Testing deep learning neural networks on public datasets is fun, but it’s usually on unseen data that you can really see how the published techniques really perform.
Recently, I was trying to detect human faces on Game of Thrones footage. I was surprised to see that the most widely used techniques didn’t fare really well.
I first tried OpenCV HaaR Cascade detector, then Dlib HOG frontal face detector. In both cases, it worked well only in ideal cases (frontal face, no weird lighting, no occlusion). In a real-world scenario, this means useless.
I then came across this link that advertised OpenCV DNN Face detector as performant. The result was better than OpenCV HaaR Cascade detector and Dlib HOG frontal face detector, but still not really good on my Game of thrones footage. I then understood that yes, human face detection is an academically solved problem on many datasets, but many of those datasets do not reflect yet the true “in-the-wild diversity” you can have in many footages.

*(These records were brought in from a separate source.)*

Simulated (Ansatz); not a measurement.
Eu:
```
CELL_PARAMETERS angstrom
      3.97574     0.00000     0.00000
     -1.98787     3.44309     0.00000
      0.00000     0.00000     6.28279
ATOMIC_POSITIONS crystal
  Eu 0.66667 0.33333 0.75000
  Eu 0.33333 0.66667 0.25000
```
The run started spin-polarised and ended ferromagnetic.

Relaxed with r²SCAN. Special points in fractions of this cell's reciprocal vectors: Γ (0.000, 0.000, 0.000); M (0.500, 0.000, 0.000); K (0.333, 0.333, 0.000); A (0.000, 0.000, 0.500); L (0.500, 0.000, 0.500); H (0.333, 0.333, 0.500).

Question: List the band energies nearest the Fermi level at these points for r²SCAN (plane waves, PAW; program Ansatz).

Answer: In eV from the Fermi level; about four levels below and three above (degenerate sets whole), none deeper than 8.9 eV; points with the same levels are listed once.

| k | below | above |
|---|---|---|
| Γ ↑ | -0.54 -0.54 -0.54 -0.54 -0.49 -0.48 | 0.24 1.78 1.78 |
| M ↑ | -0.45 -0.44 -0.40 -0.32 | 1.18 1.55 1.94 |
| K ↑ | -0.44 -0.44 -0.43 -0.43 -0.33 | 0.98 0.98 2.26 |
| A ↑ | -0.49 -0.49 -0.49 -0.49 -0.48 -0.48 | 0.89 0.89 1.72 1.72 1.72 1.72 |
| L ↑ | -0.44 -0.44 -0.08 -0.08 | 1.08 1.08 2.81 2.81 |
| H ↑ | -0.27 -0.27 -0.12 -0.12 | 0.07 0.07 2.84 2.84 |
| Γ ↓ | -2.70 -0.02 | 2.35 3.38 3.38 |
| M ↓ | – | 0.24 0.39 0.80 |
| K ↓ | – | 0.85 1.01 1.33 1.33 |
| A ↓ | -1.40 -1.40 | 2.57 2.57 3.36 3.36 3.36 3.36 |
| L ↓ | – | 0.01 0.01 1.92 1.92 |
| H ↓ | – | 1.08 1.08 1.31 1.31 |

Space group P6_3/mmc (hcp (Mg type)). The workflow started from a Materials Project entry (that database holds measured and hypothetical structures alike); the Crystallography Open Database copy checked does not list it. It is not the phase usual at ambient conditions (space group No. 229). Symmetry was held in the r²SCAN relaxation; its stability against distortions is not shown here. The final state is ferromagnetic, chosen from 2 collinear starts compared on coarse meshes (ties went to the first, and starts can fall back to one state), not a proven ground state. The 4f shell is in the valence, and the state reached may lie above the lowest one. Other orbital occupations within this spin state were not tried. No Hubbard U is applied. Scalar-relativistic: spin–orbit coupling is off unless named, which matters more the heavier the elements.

I then googled around to see what really is the state of the art for human face detection in 2019. I finally came across this repo and their RetinaFace network, but they didn’t provide any Dockerfile so it was a bit of a pain to install and run. I made the Dockerfile, made some tests, and the results are outstanding! On my Game of Thrones footage, their RetinaFace network performs really well, even for human faces with odd angles, occlusion, and poor lighting.
I set up a Github repository (https://github.com/francoisruty/fruty_face-detection), with a ready-made Dockerfile, short instructions and the neural network pre-trained weights. Feel free to use it to test the RetinaFace network in 5min max, on any footage!